[卓越演講2026-5] On Reusing Model Parameters
- 講者陶大程 特聘教授 (College of Computing & Data Science, Nanyang Technological University)
邀請人:廖弘源 - 時間2026-07-06 (Mon.) 10:00 ~ 12:00
- 地點資訊所新館106演講廳
線上串流
摘要
The rapid rise of large language models and foundation models has fundamentally reshaped the paradigm of deep learning. Beyond conventional end-to-end training, an increasingly important question is how to effectively reuse existing model parameters to improve performance, scalability, and data efficiency. Parameter reuse, through model fusion, knowledge transfer, model editing, and adaptation with limited data, offers a principled alternative to training ever-larger models from scratch.

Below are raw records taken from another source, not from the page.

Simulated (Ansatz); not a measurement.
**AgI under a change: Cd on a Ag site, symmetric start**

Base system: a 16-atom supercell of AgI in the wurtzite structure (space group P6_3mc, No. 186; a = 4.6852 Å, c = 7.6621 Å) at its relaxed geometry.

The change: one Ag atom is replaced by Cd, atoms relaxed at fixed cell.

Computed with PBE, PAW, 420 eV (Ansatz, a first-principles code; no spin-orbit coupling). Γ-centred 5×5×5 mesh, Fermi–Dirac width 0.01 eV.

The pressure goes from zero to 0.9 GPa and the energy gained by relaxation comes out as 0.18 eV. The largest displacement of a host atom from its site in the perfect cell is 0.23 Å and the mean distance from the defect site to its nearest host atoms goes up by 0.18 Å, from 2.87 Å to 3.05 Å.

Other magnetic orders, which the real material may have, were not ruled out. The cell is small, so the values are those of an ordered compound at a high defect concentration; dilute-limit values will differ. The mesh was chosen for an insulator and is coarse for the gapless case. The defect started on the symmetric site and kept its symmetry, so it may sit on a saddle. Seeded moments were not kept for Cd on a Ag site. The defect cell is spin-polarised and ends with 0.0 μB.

In this talk, we revisit recent advances in deep model fusion from the broader perspective of parameter reuse. We present a systematic taxonomy of existing approaches and analyze their underlying mechanisms, scalability, and theoretical implications. In particular, we introduce our recent developments, including (1) weight learning based model fusion and data-adaptive MoE upscaling, (2) subspace learning approaches that exploit structured parameter geometry, and (3) enhanced multi-task fusion strategies that integrate pre- and post-finetuning to reduce representation bias between merged and task-specific models.
By framing model fusion as a principled study of parameter reuse, we highlight both its practical advantages, improved efficiency, robustness, and reduced reliance on annotated data, and the open challenges that remain for large-scale foundation models.